The Wolf Children Guide to Hating Your Parents

If anyone comes to me and does not hate father and mother, wife and children, brothers and sisters—yes, even their own life—such a person cannot be my disciple.

– Jesus (Luke 14:26)

Wolf Children is a film experience.  From the way Hosoda artfully demonstrates the passage of time to his wonderfully fluid animation, and from (very) uncomfortable scenes to poignant moments, the film is absolutely memorable.  One facet I enjoyed most was seeing Ame and Yuki take such right turns, both from who they were when they were younger and from each other.  Ame’s storyline is perhaps more interesting, as he transforms from a scared little boy to a more instinctual and brave creature (Warning: spoilers ahead).

ame wolf children
Art by 絃巫 (Pixiv ID 29029326)

Hana, Yuki and Ame’s mother, is at first very open to Ame’s changes, as she is very unsure of how to rear her cubs within their father’s heritage (some reviewers have focused on this theme).  But when she becomes aware that Ame has chosen to leave their family and become fully wolf all the time, Hana tries with all her motherly might to stop him.  And through it all – through tears, emotional verbal exchanges, and physical injury, Ame is resolute.  He has made his decision, and he will leave his human family to join an animal one.
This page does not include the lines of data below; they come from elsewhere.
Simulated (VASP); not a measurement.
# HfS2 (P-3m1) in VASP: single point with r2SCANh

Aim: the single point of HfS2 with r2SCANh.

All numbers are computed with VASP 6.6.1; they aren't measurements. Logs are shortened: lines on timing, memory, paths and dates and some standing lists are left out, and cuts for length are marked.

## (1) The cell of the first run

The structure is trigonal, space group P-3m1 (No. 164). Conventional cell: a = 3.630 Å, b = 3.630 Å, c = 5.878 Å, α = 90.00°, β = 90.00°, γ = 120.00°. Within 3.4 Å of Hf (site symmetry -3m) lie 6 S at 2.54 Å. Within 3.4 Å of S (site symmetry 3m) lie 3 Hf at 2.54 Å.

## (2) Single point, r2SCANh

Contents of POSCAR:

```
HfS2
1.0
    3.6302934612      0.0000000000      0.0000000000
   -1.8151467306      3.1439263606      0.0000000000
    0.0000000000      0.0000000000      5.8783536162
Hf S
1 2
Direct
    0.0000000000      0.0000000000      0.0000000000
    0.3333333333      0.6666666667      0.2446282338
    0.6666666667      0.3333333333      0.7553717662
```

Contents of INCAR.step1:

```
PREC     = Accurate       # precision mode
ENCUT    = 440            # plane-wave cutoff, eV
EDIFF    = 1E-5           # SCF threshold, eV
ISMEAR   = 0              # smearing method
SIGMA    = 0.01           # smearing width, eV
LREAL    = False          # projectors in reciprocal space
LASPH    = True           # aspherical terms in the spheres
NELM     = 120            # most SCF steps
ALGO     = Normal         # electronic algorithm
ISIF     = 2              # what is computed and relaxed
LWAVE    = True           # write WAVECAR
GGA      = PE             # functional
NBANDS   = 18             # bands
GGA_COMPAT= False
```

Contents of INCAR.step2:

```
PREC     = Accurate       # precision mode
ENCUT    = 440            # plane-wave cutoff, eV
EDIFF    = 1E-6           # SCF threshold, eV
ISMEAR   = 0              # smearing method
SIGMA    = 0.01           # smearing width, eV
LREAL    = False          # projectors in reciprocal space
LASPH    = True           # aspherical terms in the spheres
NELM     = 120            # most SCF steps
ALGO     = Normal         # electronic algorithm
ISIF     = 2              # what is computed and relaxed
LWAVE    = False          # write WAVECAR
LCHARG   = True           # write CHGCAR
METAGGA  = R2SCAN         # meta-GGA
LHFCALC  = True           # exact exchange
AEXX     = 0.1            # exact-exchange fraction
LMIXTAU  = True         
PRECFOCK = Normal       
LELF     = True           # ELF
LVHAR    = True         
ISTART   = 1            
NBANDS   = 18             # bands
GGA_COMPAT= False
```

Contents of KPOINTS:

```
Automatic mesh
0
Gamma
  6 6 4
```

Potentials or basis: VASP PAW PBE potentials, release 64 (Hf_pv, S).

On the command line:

It’s this resolution that is often lacking when we jump into a hobby or lifestyle.  While our emotions may say we’re “all in,” our motivations sometimes slow or cease entirely, and we oftentimes see little change in our life from a project or idea that had once consumed us.  In fact, at this time of year, we might look back to 365 days ago and find that we haven’t changed much, although we may have intended to.

When it comes to Christianity, Jesus is very clear about this lukewarm commitment – He doesn’t want any of it.  Jesus explains this idea in a couple of short stories, including this one:

Suppose one of you wants to build a tower. Won’t you first sit down and estimate the cost to see if you have enough money to complete it? For if you lay the foundation and are not able to finish it, everyone who sees it will ridicule you,saying, ‘This person began to build and wasn’t able to finish.’

– Jesus (Luke 14:28-30)

In other words, if you aren’t willing to give your all, you cannot be a disciple of Christ.  His harshest words regarding this difficult teaching are those given at the beginning of this post – if you do not hate your family, you cannot be Christ’s disciple.  Jesus is emphasizing the extreme cost of discipleship – nothing must come before Christ, and in fact, it must be nothing BUT Christ.

Ame demonstrates this bold commitment.  At one point, hearing his mother’s pleas, he hesitates, perhaps thinking of returning to his human home.  But before he can change his mind, Ame runs off, probably to never be seen by his mother or sister again.  He has given up those bonds, and put on a new life.

Christians, too, must be sure to value Christ above all – even at the risk  of leaving behind all we hold most dear.  We may never have to actually leave family, as Ame did, but our resolution cannot be any thinner – the cost of discipleship for a Christian is his or her very life.  The question is, are we willing to pay it?


6 thoughts on “The Wolf Children Guide to Hating Your Parents

  1. I’ve just watched this beautiful movie ))) It’s fantastic)) After watching i immediately wanted to check do you have something about it on your website , and I am glad I found this article))) Thank you very much )))

  2. To abandon your family is the ultimate betrayal and destruction of the social order. It was rare for Jesus to be wrong, but he was wrong when he said that and Ame was a spoiled little twit.

    1. I guess it depends on your perspective. If Jesus is God and truth, which I believe he is, he is never wrong. And here, his truth is imbued by the idea that God is eternal and holy and far more a priority than anything earthly, and beyond that, HE is our family. As Jesus tells us, we are part of his heavenly family—we must prioritize that family, if it comes down to it, over our temporal earthly one.